Eliud Kipchoge Makes History – But Not The Record Books!
This month, Kenyan runner Eliud Kipchoge completed a full marathon in less than 2 hours; making history, but not the record books!
The long-distance runner covered an entire circuit of 26.2 miles in an earth-shattering 1 hour, 59 minutes and 40 seconds.
However, this monumental achievement won’t be recorded in the annals of history, at least, not officially.
This is because the race, which took place in Austria, Vienna on the 12th of October, is not classified as an open event.
Additionally, the runner utilized a team of rotating pacemakers and was provided with refreshments on the hoof, contrary to regulations stipulated by the IAA, the body governing world athletics.
The Ineos 1.59 challenge was designed specifically to try and smash the 2-hour marathon barrier and had millions lavished upon it.

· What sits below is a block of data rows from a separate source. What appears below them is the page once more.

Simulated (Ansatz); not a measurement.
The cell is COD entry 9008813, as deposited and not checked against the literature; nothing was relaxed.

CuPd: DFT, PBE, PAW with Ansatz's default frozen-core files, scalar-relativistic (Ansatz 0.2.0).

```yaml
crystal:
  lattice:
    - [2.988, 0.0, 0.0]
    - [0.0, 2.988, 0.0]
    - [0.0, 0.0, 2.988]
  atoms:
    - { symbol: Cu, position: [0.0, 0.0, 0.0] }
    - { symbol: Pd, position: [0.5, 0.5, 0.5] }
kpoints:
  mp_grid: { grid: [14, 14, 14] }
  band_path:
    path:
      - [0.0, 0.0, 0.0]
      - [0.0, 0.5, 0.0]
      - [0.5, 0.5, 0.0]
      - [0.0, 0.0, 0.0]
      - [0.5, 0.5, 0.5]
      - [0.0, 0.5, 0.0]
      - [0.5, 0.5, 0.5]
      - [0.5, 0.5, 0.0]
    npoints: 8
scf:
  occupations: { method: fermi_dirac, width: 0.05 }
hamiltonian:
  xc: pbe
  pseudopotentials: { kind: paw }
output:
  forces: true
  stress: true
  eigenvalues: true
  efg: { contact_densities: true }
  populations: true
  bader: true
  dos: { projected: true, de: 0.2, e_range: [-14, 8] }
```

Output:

It took place in Vienna’s Prater park, comprising of 4.4 laps of almost 6 miles, where the venue was handpicked for its evenness.
Almost everything about the race was stage-managed. The event, supported by Britain’s richest man, Jim Ratcliffe, was specifically designed to replicate marathon conditions; even down to the cheering crowd!
No expense was spared in the staging of the event; from the sweeping of the track to the input of Ineos’s cycling aerodynamics boffins (another passion project of the petrochemical billionaire Ratcliffe).
Technology also assisted the Kenyan athlete, with the pace car beaming a laser onto the track ahead, keeping Kipchoge informed of his target pace.
And the shoes? A white pair of Nike Vaporflys was the winning formula, also donned by Kipchoge’s entire team – albeit, in pink!
The sneaker has now been worn in the top five fastest marathons in the world, within a 13-month timescale. Their success is so huge it’s even raised a concern about their legitimacy in running!
At 34 years of age, Kipchoge is a veteran runner, with many records behind him.
He is the current London Marathon champion, a title he has won on several occasions previously, including in 2015, 2016 and 2018.
He is also the winner of the Olympics marathon title, in Brazil 2016.
And it is not the first time the Kenyan has attempted the sub-2-hour marathon.
He also holds the official record for the fastest marathon speed, recorded in Berlin, coming in at 2 hours 1 minute and 39 seconds in 2018. Previously, missed his target speed by a mere 25 seconds at Monza, Italy, in the preceding year.
Given all his success, it may surprise some to know that Kipchoge did not enter the world of serious competitive running until relatively late on – at the age of 16 after he had graduated high school.
This was the year that he met the Olympic medalist Patrick Sang, the man who was to be his trainer.
Breaking the 2-hour barrier for a marathon is an epic achievement for any runner, but is surely far from the last record that this legendary athlete will set!